Finding Torque, Angular Velocity & Potential Energy of a Uniform Rod

[grouchy]

A uniform rod has length 87 m and mass 8 kg. A mass of 8 kg is attached at one end. The other end of the rod is pivoted about the horizontal axis.

a) determine the torque immediately after the rod-plus-mass system is released from the horizontal position.

b) After the rod-plus-mass system is released, it rotates freely. Determine its angular velocity as the rod passes through the vertical direction. Answer in units of s^-1

c) The angle between the instantaneous position of the rod and the initial horizontal direction is 67 degrees. How much potential energy is released in going from 0 degrees to 67 degrees?

 

[grouchy]

A uniform rod has length 87 m and mass 8 kg. A mass of 8 kg is attached at one end. The other end of the rod is pivoted about the horizontal axis.

a) determine the torque immediately after the rod-plus-mass system is released from the horizontal position.

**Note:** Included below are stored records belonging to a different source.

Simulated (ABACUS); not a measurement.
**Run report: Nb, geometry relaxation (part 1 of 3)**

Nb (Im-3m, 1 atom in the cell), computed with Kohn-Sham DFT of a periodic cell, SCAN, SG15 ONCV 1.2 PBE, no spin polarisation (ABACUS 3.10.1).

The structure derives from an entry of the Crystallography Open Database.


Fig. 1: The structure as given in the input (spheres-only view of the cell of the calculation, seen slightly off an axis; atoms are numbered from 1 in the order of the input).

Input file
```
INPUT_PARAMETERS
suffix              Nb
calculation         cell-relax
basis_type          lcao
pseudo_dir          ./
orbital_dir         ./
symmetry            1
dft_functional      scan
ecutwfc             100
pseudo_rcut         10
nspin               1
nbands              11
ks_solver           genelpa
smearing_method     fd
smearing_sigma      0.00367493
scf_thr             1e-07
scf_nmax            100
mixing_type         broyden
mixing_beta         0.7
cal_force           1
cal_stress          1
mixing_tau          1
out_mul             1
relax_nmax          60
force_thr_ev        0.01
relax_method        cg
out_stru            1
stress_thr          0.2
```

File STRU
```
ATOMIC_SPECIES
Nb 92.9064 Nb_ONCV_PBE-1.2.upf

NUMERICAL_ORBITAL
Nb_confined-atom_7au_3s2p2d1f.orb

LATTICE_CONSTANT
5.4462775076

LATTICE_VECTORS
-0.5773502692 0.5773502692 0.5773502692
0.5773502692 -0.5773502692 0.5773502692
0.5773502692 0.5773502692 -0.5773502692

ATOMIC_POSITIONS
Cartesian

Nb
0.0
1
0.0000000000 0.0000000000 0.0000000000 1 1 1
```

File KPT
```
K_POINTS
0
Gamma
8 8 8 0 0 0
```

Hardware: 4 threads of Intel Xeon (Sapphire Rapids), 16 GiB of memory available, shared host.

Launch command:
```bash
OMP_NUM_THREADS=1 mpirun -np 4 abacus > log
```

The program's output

b) After the rod-plus-mass system is released, it rotates freely. Determine its angular velocity as the rod passes through the vertical direction. Answer in units of s^-1

c) The angle between the instantaneous position of the rod and the initial horizontal direction is 67 degrees. How much potential energy is released in going from 0 degrees to 67 degrees?

I found how to do part a

T = m(rod)gl +m(mass)gr
T = 8(9.8)(87) + 8(9.8)(43.5)
T = 10231.2 kgm^2/s^2

still got no clue how to attack b or c.

 

[grouchy]

A uniform rod has length 87 m and mass 8 kg. A mass of 8 kg is attached at one end. The other end of the rod is pivoted about the horizontal axis.

a) determine the torque immediately after the rod-plus-mass system is released from the horizontal position.

b) After the rod-plus-mass system is released, it rotates freely. Determine its angular velocity as the rod passes through the vertical direction. Answer in units of s^-1

c) The angle between the instantaneous position of the rod and the initial horizontal direction is 67 degrees. How much potential energy is released in going from 0 degrees to 67 degrees?

Found b...
Στ=I*α

I=8*87^2/3+8*87^2
I=80736

α=0.127 rad/s^2

θ=π/2

using energy
m*g*h=.5*m*v^2=.5*I*ω^2

9.81*(8*43.5+8*87)=.5*80736*ω^2
0.50 rad/s

P.S. Any help with c?